- The Washington Times - Monday, September 17, 2001

Ralph Friedgen knew things were not back to normal when he took a break from game planning to go out for a meal.
"I went out to dinner with my wife [Saturday] night in D.C.," the Maryland football coach said. "We were the only two people in the restaurant. I guess people were afraid to go down there. That's a little eerie."
Similar to everywhere else, things have been bizarre for the Terrapins since Tuesday's tragic events. Several players, for example, waited anxiously to hear about relatives who worked in either the World Trade Center or the Pentagon during the plane crashes. Fortunately, none of those relatives was injured. On a comparatively trivial scale, the Terps' home game with West Virginia scheduled for Saturday was postponed until Sept. 29. All Division I football games were scrapped in light of the horrific week.

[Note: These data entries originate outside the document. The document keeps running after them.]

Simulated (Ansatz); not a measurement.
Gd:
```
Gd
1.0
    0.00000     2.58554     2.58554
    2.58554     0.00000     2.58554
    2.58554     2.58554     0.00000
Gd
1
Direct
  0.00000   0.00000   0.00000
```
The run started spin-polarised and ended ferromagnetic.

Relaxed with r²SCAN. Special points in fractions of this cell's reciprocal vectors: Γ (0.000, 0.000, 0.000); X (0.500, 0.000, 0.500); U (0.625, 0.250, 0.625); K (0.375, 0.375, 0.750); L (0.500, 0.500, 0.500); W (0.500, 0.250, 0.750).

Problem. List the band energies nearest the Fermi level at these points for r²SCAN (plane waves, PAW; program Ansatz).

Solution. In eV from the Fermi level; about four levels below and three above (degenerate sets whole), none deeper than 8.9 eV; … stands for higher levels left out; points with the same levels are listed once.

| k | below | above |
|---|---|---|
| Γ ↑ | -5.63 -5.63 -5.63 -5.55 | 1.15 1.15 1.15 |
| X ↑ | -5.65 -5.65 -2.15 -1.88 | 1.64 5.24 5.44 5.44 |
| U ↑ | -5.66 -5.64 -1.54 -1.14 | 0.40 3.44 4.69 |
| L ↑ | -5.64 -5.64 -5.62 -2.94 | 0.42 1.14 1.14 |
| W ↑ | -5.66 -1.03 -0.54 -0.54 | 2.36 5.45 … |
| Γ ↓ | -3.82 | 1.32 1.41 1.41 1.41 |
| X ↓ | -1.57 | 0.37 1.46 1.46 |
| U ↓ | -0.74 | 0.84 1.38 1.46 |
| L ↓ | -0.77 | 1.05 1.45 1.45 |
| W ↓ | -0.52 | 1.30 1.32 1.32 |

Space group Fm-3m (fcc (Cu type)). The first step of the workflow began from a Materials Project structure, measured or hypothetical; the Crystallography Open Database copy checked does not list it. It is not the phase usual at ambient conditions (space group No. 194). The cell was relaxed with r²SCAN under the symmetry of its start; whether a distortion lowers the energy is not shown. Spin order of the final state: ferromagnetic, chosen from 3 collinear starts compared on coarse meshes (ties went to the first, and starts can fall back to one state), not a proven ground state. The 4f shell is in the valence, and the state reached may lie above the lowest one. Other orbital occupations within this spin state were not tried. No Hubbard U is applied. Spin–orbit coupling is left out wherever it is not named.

The team returns to practice tonight in preparation for Saturday's game at Wake Forest. Maryland was off to a spectacular start this season with a 2-0 record while outscoring opponents 73-10 before the sobering dose of reality did what no opponent could stop it cold.
"I gave the kids off Friday and Saturday so they could be home with their parents," said Friedgen, who learned of the cancellation late Wednesday afternoon. "I think they were disappointed they didn't play. It's hard to prepare as hard as they did all week and then at the last minute tell them, 'Look fellas, we're not playing.' When I look back at it, it was probably the right decision. The more things go on, the way I see it, the more incredible it is. And I don't see it going away any time soon."
Friedgen is not sure how the team will react coming off such an emotional weekend but suspects the overall character he's seen to this point will keep the group moving in a positive direction. The Terps went through a 1?-hour practice on Thursday knowing they had no game that weekend. Maryland faces a rejuvenated group in its first road game of the season when it visits the Demon Deacons, who also are 2-0, including an upset of East Carolina.
"Hopefully, we haven't lost any of the momentum we had, because I thought we had good momentum," Friedgen said. "I really do think when the kids practiced [last week], they forgot about it. I was surprised at how well they practiced. So I think there is a cathartic process going on there where their minds are off it for a while and they are concentrating on the task at hand."
Like most Americans, the coach had a trying week. One of his daughters flew home from England last Monday, but Friedgen was momentarily anxious because the busy coach was not aware of the exact day of her arrival until speaking with his wife after the terrorists' attacks. As soon as he heard of Tuesday's events, he called his wife to take his two youngest children out of school.
The Maryland coaching staff spent the weekend analyzing video and planning for Georgia Tech, who the Terps won't meet until Thursday, Oct. 11. The coaches had hoped to use their open week now filled by the rescheduled West Virginia game to do some advance scouting on the Yellow Jackets, who the Terps face only five days after Maryland's Oct. 6 game with Virginia. However, Friedgen admits it has been difficult to concentrate on football the last few days.
"We talk and say, 'We can't believe it's all happening,' " he said. "It's a tragedy and it's a crisis, and yet you have to do your job. It's a distraction for everybody."
A distraction the coach hopes can be put aside on the field this week and not get in the way of a promising season. Friedgen owns a master's degree in sports psychology but doesn't know how that will help his team mend in this unprecedented situation.
"Our kids have never experienced something like this," Friedgen said. "I don't know if the longer [the aftermath] goes on it gets worse or whatever. We'll have to see."
Note Saturday's Wake Forest-Maryland game will start at 3:30 p.m. and will not be televised. The rescheduled West Virginia-Maryland game will start at noon and also will not be on television.